Overview


Challenges
  • Deepwater well
  • Pressure spikes
  • Inclination build up from 48 to 88°
  • HP/HT conditions
  • Reactive shales and soft formations
Results
  • Improved ROP 48%
  • Increased flow rate 14%
  • Maximized drilling efficiency
  • Eliminated NPT and downhole losses
  • Maintained adequate pressure and temperature controls
  • Achieved total depth of 9,258 ft (2822 m)
Case study details

An independent national oil company in Brazil required a synthetic drilling fluid for a challenging deepwater well. Located in the Atlanta field in the Santos basin, the well had a water depth of 5,088 ft (1551 m), a 143⁄4-in. (375 mm) section with a maximum anticipated density of 9.3 ppg, and inclination build up from 48 to 88°, landing at the top of the unconsolidated sand/sandstone reservoir. Constant rheology, lower viscosity, and fragile gel strength had to be maintained to promote effective hole cleaning and a successful casing run, while minimizing pressure impacts to protect the formation.

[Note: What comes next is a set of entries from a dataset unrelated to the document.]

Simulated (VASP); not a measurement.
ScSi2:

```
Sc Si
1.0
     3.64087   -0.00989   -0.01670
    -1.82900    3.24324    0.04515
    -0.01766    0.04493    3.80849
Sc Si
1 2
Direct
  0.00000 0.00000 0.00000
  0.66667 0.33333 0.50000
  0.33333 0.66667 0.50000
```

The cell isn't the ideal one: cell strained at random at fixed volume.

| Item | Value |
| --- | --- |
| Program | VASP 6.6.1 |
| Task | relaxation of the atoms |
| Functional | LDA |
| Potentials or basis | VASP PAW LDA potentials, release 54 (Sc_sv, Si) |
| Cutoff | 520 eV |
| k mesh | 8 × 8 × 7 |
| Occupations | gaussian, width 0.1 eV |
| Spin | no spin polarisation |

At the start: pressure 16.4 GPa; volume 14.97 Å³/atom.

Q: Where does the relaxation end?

The fluid also needed to withstand high-pressure-high temperature (HP/HT) conditions, improve equivalent circulating density (ECD), and manage pressure spikes compared to offset wells drilled with a paraffin-based conventional drilling fluid. The operational drilling window was narrow with pore pressure at approximately 8.8 ppg and formation integrity at 10.1 ppg. Reactive shales and soft formations were expected with risk of lost circulation. An accurate hydraulics analysis had to be performed to aid in eliminating downhole losses and nonproductive time (NPT).